Energy consumer advocacy group Power for People Coalition (P4P) has expressed concern about the looming energy crisis in the remote areas of the country.
In a statement, P4P warned over the weekend that the National Power Corp. (Napocor)'s decision to cut electricity service to areas being served by the Small Power Utilities Group (SPUG) could be an indicator of what the Philippines can expect this year due to the energy grid's reliance on fossil fuels.
The National Electrification Administration (NEA) has said that Napocor would reduce services to SPUG areas starting Feb. 1 due to fuel supply shortage and the delay in universal cost for missionary electrification subsidy payment.
SPUG supplies electricity to remote communities as mandated by Republic Act 9136 or the Electric Power Industry Reform Act through small diesel power plants.
Gerry Arances, P4P convenor, said the small communities served by the diesel power plants of Napocor would have greatly benefited instead from indigenous renewable energy sources, both in terms of steady supply and affordability of energy.
Arances said the communities served by Napocor are not connected to the main grid and have relatively lower energy requirements.
He said they are also not in a financial position to pay for high-priced electricity from diesel.
'We are running out of diesel and we can't just keep using the people's money to buy more,' Arances said.
'Instead of spending the people's money to continue to subsidize diesel purchases, the Department of Energy could have used these resources to build microgrids that would spare the residents from the worst effects of the power crisis,' he said.
Arances expressed concern that the same thing could soon happen to the national grid.
'Coal and natural gas prices continue to rise. We cannot be trapped in chasing electricity with more money to be paid by consumers,' he said.
'Ultimately, consumers would balk and stop paying or there will be simply no fuel to burn. Let's break out of the trap and fast-track renewable energy development,' Arances said.
Napocor said the continued increase in the average price of diesel has led to the depletion of its funds for fuel.
The Energy Regulatory Commission, for its part, has assured the public that it would expedite the review of Napocor's relevant petitions following due process and proceedings, in addition to looking for alternative solutions to solve the present crisis in missionary areas, while ensuring that reasonable prices and quality service would be provided.

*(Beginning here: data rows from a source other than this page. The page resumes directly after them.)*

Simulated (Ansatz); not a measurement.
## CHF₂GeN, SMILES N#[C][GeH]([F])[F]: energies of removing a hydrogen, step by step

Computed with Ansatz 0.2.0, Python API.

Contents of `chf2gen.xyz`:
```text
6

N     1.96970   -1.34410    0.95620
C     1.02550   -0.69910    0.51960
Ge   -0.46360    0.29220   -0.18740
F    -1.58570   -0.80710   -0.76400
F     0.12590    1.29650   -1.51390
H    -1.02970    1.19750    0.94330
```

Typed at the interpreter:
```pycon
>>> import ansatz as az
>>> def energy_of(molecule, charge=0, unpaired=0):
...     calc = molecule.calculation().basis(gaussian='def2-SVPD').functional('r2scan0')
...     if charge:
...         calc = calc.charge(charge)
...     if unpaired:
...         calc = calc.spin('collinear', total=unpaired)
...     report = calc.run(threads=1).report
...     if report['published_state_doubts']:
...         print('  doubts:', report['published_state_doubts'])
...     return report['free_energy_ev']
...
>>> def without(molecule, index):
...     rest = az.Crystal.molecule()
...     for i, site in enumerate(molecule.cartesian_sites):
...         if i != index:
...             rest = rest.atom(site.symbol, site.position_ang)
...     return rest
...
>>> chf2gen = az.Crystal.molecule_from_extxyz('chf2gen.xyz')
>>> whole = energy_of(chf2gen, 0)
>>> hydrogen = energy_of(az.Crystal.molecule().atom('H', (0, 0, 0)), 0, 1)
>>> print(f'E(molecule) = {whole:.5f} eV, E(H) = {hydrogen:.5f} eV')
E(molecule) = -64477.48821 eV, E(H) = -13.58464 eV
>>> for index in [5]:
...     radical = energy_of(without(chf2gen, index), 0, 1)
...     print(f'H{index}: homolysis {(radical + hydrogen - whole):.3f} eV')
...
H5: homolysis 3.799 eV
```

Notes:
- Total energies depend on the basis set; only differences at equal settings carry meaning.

Meanwhile, Sen. Win Gatchalian has also called on the DOE to ensure that the expected entry of additional power supply would be realized within the first half to prevent power interruptions during the summer months.
'While the energy department has already flagged possible 12 yellow alerts between March and November this year, it needs to ensure that the expected additional supply is attained before demand peaks during the summer months,' Gatchalian said.
The lawmaker also urged the DOE to ensure that no maintenance shutdown of existing power plants would occur during the peak months to prevent any red alert status which causes rotational brownouts.
In addition, Gatchalian asked the government to step up its energy conservation campaign by comprehensively implementing Republic Act 11285, also known as the Energy Efficiency and Conservation Act.
The law, which Gatchalian co-authored and sponsored in the Senate, provides for the implementation of a Government Energy Management Program (GEMP) aimed at reducing the government's monthly consumption of electricity and fuel use of government vehicles.
Also covered in the GEMP are government-owned and controlled corporations, government financial institutions, state universities and colleges, and local government units.
The DOE has been pushing for demand-side management programs for various sector to help ease the expected tightness of supply in the summer months.
These programs are focused on the utilization of efficient equipment and appliances, as well as the promotion and implementation of policies and programs that best fit each industry.
The agency had expressed concern about supply in the upcoming summer months, when thin power reserves will be met with higher demand.
Based on the DOE's latest 2023 outlook, which factors in the projected forced outage ranging from 500 to 600 megawatts (MW) for the entire year along with the operation of existing and committed power plants, the Luzon grid may encounter yellow alerts possibly for several weeks, including the entire month of May.
These yellow alerts, however, could turn into red alerts should there be a sudden breakdown or outage of a major power plant with capacity of anywhere between 100 to 200 MW.
A yellow alert is raised when there are not enough reserves to cover the largest running generating unit at the time, but does not necessarily lead to power outages.
Red alert, on the other hand, is placed over the grid when the supply to demand balance further worsens, which can lead to rotating power interruptions.